Busted Lips & Lunch Money

A few days ago I got my first piercing. You could say it was all a bit unusual and spur of the moment. To be honest, I never thought of myself as a piercing person. Ok, there was a moment or two in the middle school maze when I contemplated whether I could pull off a diamond cubic zirconia earring. Disclaimer, at the time I also wore t-shirts three sizes too large and my favorite meal was lunchroom pizza with ranch dressing. So  it is fair to say that that does not count. Nevertheless, I ended up getting my lip (of all places) pierced late last week.

Like most piercings it happened pretty quick. Unlike most piercings, I had it done during a basketball game. A few seconds after losing the tip, my man catches a post entry seventeen feet out, takes one wide eyed glance at me, the basket, back to me again, then puts his head down and barrels towards the rim. In textbook fashion, I cut off his blind charge. In textbook fashion I threw my arms straight up and bodied him with my chest. And when he was supposed to throw the ball out of traffic—his path impeded, he instead cleared some space between his elbows and my face then flicked in a shot that should have never graced the FGM column.

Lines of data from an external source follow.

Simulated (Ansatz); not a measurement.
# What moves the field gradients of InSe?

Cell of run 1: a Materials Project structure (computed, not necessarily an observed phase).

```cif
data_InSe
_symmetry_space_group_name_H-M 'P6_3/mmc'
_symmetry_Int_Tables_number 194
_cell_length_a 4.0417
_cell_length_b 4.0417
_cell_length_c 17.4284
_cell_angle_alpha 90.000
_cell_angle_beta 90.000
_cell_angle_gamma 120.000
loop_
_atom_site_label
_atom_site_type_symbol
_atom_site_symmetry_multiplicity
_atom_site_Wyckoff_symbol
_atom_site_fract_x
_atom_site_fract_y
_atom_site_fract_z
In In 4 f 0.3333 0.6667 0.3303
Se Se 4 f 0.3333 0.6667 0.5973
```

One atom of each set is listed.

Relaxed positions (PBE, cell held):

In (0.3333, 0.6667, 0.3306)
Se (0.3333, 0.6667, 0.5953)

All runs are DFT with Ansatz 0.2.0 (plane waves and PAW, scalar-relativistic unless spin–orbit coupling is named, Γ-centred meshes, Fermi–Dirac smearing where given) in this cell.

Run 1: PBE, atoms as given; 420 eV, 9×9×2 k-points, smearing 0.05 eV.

I was not too thrilled about losing the tip or being scored on (or elbowed in the face for that matter). I made it down the court and misfired an uncontested hook shot of my own just before a ref stopped play and deemed my face a “contamination hazard”. One of my teeth—I am guessing either a lateral incisor or canine—punctured my lower lip during that first play. Amid the chants of “bro, you’re leaking”, my teammates best described the scene as a bad vampire flick—something like the Twilight series I suppose. I like to call it an unconventional first piercing.

During the hydrogen and peroxide shower that followed, I had a few moments to marinate on the bloody situation. Dab dab. Painless. Dab. I wonder if this is what fish feel like when they— Dab dab dab. Probably should have woken up early and got fitted—dab—for a mouthpiece a few days back. Dab dab. Mouthpiece would not have stopped my bottom teeth—dab—from going through my lip though. Dab dab. Do they even make bottom row mouth pieces for basketball? Dab dab dab. Crazy. No offensive foul or anything though? Dab. Bullied. Dab. Shit.

My coach at Stanford would call it getting your jacket taken on the schoolyard. My current coach fancies the analogy of Jimmy punching you in the face—BAMMM!— and taking your lunch money behind the gymnasium. One way or another, (literally and figuratively speaking) I was cold and hungry sitting on the bench nibbling a dry mound of gauze and waiting for the trainer to clean my jersey.

Could I have avoided this mess? Was the elbow even intentional? Neither question mattered. Bloody mouth or not, I had failed the first test of the game within the game; I did not hit first.

While basketball is very much X’s and O’s, making shots, and getting defensive stops, it is just as much a game of shear aggression and undiluted willpower. It is a mental match of strong first impressions and short memories. And as my opponent aptly demonstrated, it is a game where unbridled determination can trump textbook technique. Therefore, when the ball goes up, you must ask what message you will send to your rival. That they will be warm at recess and smacking on an extra piece of pizza come lunchtime? Or that they should think twice about trying to take your coat and $2.50.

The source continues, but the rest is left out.